Why is the FCC asking for this report now?
In the American Recovery and Reinvestment Act, Congress asked the FCC to produce a national broadband plan. Something like this is going on in many places around the world, as countries are transitioning to what is generally called “next generation connectivity.” This mostly means much higher speeds and ubiquitous access, so that, essentially, we will be seeing speeds that are 10, 20, 50 times the speeds that we’re currently looking at, within three to 10 years in different places. And we’re looking to a world where we all walk around with devices that connect us to this capability seamlessly, anywhere, anytime. The question facing all of these countries is, How do we get there as quickly as possible, with the best terms for consumers, without too much inequality in the ability to get to that set of capacities? That’s the challenge for the FCC, and that’s the challenge for regulators throughout Europe and in Japan. Several countries have already been through this process of next generation planning; several countries are currently in the midst of it, as is the United States. What the FCC asked us to do was find out what has happened in other countries. Our basic charge is to figure out how we learn from both the current plans and the experience of other countries, so that we don’t make their mistakes, and so that we can correct our own mistakes by looking at what they did well. That’s the purpose of this report, within the context of the national broadband planning exercise.
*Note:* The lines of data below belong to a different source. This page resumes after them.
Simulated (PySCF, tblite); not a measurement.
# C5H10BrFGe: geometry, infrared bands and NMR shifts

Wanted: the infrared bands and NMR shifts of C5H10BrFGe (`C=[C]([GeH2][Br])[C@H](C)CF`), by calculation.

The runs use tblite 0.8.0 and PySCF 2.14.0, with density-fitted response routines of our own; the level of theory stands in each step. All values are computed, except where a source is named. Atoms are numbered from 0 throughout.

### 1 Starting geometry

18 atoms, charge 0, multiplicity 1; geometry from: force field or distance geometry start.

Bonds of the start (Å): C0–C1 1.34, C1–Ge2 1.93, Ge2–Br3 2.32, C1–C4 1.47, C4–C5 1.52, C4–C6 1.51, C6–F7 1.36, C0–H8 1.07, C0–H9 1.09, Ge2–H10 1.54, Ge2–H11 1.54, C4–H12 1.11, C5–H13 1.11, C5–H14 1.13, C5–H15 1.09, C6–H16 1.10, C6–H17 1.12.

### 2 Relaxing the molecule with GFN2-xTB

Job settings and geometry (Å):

What were the key takeaways?
I think there are two pieces of news that will be most salient for people as they look at this report. The first is a response to the question, How are we doing? The answer is that we’re overall middle-of-the-pack, no better. The second responds to the question, What policies and practices worked for countries that have done well? The answer to that is, there is good evidence to support the proposition that a family of policies called “open access,” that encourage competition, played an important role.
First, there have been many arguments about whether the United States is doing just fine or whether we should be concerned. During the presidential campaign, Barack Obama expressed concern with the idea that the United States would be a middling performer, and that we needed to do better. One of the things that we’ve done is developed much more nuanced and multidimensional benchmarks than have been used in the past to allow us to answer the question, Is the United States in fact performing weakly? What we found across many dimensions on fixed and mobile penetration—that is to say, how many people have capacity—as well as on other core measures—particularly different approaches to measuring capacity, such as speed and prices—is that we’re very much in the middle of the pack. We’re somewhere in the third quintile of the OECD countries, which is not fundamentally different from what some of the more widely cited existing benchmarks show. We went well beyond simply accepting the existing benchmarks and statistics, like those of the OECD, however. We undertook additional new research, our benchmarks have many more dimensions, and we correlated independent studies with existing benchmarks to evaluate the level of confidence we can have in the findings.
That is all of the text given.